November Read of the Month: “Don’t Try,” by Nathan Brown and Jon Dee Graham

Reviewed by William Bernhardt

Though many contemporary poets pen wonderful work, this is not an age characterized by innovation. The free verse/blank verse modern poem looks much the same from one page to the next. Consequently, when a couple of artists jointly produce something genuinely innovative, we should all sit up and notice.

John Dee Graham

John Dee Graham

This is just such a book.

Don’t Try is a collaboration and communion between two talents, Nathan Brown and Jon Dee Graham. Brown is the author of twelve books, most of them poetry, and a former Poet Laureate of Oklahoma. Graham is a musician, a major figure in the Austin singer-songwriter scene. They might, at first glance, seem an unlikely duo. But the result is something splendid.

Nathan Brown

Nathan Brown

Most of the poems in this book take the form of a responsive reading. They start with a title extracted from the work of Charles Bukowski. Both authors provide their own riffs on the topic, typically alternating thoughts in an artful manner. Brown’s comments appear in Garamond font, while Graham’s are in Courier New. The lines tend to be brief, and both authors avoid capital letters, recalling e.e. cummings. The interaction and exchange are easy to follow and rarely fail to intrigue. Occasionally, Brown and Graham deliver separate poems using the same title, most memorably in “I didn’t recite them Shelley” and “men often crawl.” The book concludes with both writers contributing, in a line recalling the film Pirates of the Caribbean, “A few rules for the starving artist that are really more just guidelines.”

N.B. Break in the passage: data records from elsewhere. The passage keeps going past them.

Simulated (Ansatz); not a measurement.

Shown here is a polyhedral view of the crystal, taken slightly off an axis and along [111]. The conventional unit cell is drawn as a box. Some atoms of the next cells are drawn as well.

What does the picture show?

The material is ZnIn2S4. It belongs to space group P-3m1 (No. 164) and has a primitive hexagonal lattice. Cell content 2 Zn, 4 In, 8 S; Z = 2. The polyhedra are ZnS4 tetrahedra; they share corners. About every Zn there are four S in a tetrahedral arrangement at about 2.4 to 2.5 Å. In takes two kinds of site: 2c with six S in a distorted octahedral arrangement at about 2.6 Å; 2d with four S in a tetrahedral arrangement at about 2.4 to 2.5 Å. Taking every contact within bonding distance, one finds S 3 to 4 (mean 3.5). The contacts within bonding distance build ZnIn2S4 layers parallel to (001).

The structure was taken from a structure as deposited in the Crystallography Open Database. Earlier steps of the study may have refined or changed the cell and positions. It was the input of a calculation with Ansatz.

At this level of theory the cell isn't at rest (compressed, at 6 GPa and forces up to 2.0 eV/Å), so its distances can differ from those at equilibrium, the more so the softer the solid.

Some of the poems reflect upon the work of the artists who preceded them. After the title “I see Hemingway cleaning his gun,” Brown writes, “I see Virginia Woolf / loading her pockets / with rocks,” while Graham offers, “I see Kurt Cobain / in the guesthouse / with an idea and a Mossberg, / both borrowed / from Papa.” The title of the poem “this is not a poem” is taken from Bukowski, but unavoidably suggests Magritte’s famous painting, “this is not a pipe.” The difference, of course, is that Magritte’s work is a painting, not a pipe, while Brown and Graham’s poem still appears to be a poem. But they argue otherwise. Brown writes, “this is a mouse growling / gouging out the cat’s eye,” while Graham suggests, “this is a trash-tree / that has outgrown all / the trees with names.”

As you might expect from an acclaimed songwriter, Graham’s lines tend to be direct, in-your-face, and occasionally profane. Brown’s voice is subtler, perhaps more refined, as you might expect from an accomplished poet. But even given these broad generalizations, the authors can surprise. Graham occasionally manifests a sudden flash of insight, as in the poem, “eunuchs are more exact,” where he writes, “if you really / want to know / how much a thing / actually costs, then / ask someone who has / already paid.” Similarly, Brown can make the reader gasp with a sudden flash of recognition, as in “old age arrives on schedule,” where he conjures, “it hangs things, uninvited, / in the back bedroom closet / wanting to make quite clear / it is not going to leave.”

That both authors take so much from Bukowski, the so-called “laureate of American lowlife,” is perhaps not entirely startling. All three are concerned with similar themes: writing itself, relationships with women, the life of the common American, the charisma of the renegade. But in this book, Brown and Graham chart new territory and perhaps suggest new directions poetry could take in the future to attract new readers and explore new territory. The book may have the past in its peripheral vision, but the line of sight is focused squarely on the future. If you think you’ve read it all before, this book suggests that you haven’t.